Anyhoo, the people I now work with and the projects I'm assigned are different. I am cautious in my interactions at times, but the people I interact with are usually professional and I dare say glad to see me. And, I'm sooo glad to see them. I also get to work with a lot more Black and Brown people, which has a quality I can't put my finger on but I relish. Sometimes after a nice talk or meeting with quite a few of the people I work with, 'I love you,' enters my head but I don't say it.

I did say this to one colleague in the building. I felt it and I knew she needed to hear it, and I absolutely meant it. As much as I can't stand my employer, I realize I possess a lot of love for its people.

I was so relieved that in the past 2 years, my work with others outside the building has taken me away from that pit where I used to be assigned. I was asked if I want to take the place of a couple building supervisors when they retire and I said I wasn't not interested. I had a feeling I'd be asked (I'm one of the few left standing) and felt terrible imagining myself in their positions. I did, however, tell them that I liked the work I've been doing and felt pride it.

I've written on these pages many of the woes, drama, and conflict I've experienced in my building, and those were big reasons for not wanting those positions. I'd get more of the same thing but at a higher level and also a lack of support (just like I had in my previous job and with a very high likelihood I'd be facing the glass cliff). I would had seriously considered them, but I simply don't trust people there and for damn good reasons.

And, I'm too damn tired to even consider it.

Work has taken up too much of my energy, and so has my program. It's a lot of reading and when I'm spent, I don't feel like reading. We are supposed to log onto our online course portal throughout the week, but I do it at the end because I didn't have the energy. The professor told me they liked my work but that I needed to check in more. Well now that the spring/ summer-long building project-from-hell is wrapping up, I just may be able to do what they said. I just may spend today doing some of the work due this week (wah, hahaha) But, I do like the classes, my classmates and the professors. I also like strolling through the campus with my backpack (sans my 1990s barn jacket), 20 years later.

My task for this day off is to try to find ways to cut corners with chores. I think I'll start ordering my groceries online and indulge in hiring someone to clean my house once a month to save time. I may even use a laundry service twice a month. I'll have to see how much this would cost me and go from there.

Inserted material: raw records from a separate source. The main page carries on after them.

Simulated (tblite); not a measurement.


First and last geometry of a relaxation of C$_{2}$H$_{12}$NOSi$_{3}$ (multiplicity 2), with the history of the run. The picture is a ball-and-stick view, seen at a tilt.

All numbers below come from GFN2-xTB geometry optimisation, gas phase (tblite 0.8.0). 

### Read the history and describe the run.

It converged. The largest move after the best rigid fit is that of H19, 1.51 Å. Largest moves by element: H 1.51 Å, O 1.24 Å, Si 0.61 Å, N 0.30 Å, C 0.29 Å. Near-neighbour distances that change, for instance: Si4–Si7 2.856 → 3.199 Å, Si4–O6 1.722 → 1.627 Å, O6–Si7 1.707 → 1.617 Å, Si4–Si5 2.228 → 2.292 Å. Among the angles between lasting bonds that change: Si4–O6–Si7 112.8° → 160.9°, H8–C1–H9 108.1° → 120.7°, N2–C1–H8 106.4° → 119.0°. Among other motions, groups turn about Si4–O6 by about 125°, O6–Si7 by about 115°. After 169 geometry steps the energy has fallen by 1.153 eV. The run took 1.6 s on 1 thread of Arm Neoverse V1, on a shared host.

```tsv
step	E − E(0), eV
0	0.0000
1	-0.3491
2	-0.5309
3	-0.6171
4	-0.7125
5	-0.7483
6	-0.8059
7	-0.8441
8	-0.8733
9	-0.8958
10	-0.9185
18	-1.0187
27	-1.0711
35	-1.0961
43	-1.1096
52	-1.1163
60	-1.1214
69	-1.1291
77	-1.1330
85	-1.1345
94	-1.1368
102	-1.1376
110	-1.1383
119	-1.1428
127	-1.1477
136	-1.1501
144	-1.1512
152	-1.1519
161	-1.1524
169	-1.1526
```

As for the "fun" part of my life, I kind of avoid it. It distracts me and then I have to come crashing back into my busy little world. I was not in good shape for 3 days after I went to the reggae concert with my neighbor Tex, and I wasn't even intoxicated or completely stoned. I felt off for the same amount of time after coming back (and from a 15-hour drive) from my friend's in Kentucky. Diversion and work are different countries, and getting back into the work one is a hell of a re-entry.

This year has been a drag, but at least I accomplished a lot of stuff, hah.